4.1.2 Baseline Model

We compare VT-CLIP with four baselines, Zero-shot CLIP[rad21], CoOp[zhou21] and CLIP-Adapter[clip]. For fair comparison, we adopt same hand-craft prompt as Zero-shot CLIP[rad21] and CLIP-Adapter[clip]. For comparison with CoOp[zhou21], We choose the learnable content length and candidate position for class token with best performance as reported in paper, which is 16 for learnable content length and place the class token at the end of prompt template. For comparison with CLIP-Adapter, we choose the variants with only visual adapter which is the best of three variant.
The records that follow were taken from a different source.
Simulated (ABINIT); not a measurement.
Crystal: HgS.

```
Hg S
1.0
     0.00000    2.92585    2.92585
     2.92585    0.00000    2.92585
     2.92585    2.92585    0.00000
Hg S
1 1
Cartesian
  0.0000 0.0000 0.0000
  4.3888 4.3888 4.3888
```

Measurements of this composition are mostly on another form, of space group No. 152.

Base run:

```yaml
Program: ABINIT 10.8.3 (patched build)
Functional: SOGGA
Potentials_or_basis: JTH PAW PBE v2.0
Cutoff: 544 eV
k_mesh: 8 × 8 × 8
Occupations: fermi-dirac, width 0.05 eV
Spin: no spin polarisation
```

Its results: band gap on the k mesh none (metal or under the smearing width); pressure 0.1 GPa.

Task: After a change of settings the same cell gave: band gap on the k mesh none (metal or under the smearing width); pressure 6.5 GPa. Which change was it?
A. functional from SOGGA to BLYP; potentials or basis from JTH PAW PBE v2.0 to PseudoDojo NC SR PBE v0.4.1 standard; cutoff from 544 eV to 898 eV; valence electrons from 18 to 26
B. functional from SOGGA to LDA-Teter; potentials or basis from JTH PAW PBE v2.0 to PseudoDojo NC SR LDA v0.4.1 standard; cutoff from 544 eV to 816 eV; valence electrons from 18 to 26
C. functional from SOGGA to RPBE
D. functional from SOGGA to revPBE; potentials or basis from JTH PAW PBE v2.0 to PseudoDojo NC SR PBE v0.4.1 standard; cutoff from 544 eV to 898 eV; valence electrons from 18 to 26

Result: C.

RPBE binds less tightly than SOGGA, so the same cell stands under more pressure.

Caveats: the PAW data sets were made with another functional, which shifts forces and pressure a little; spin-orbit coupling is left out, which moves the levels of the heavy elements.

4.1.3 Performance Comparison & Analysis

The main results are presented in Fig. 3. The average accuracy over 11 datasets are placed at the top-left corner, VT-CLIP shows better performance over other three baselines.

Compared with Zero-shot CLIP[rad21], our VT-CLIP achieve significant improvements on all 11 datasets. Huge performance boost are achieved on datasets DTD and EuroSAT which is ranging from 20% to 50%. The improvements on generic-categories datasets like ImageNet and Caltech101 are smaller. For OxfordPets and Food101 datasets, Zero-shot CLIP has already achieved decent performance.

Compared with CoOp[zhou21], our VT-CLIP outperforms CoOp under the number of shots ranging from 1 to 16. Although CoOp achieve considerable improvement over Zero-shot CLIP, the performance are still worse than our VT-CLIP. Note that CoOp achieve the result from a perspective of prompt learning and demonstrate that the prompt base methods are competitive approach for enhancing vision-language model but its potential is not more promising than finetuning an additional module over frozen pre-trained model.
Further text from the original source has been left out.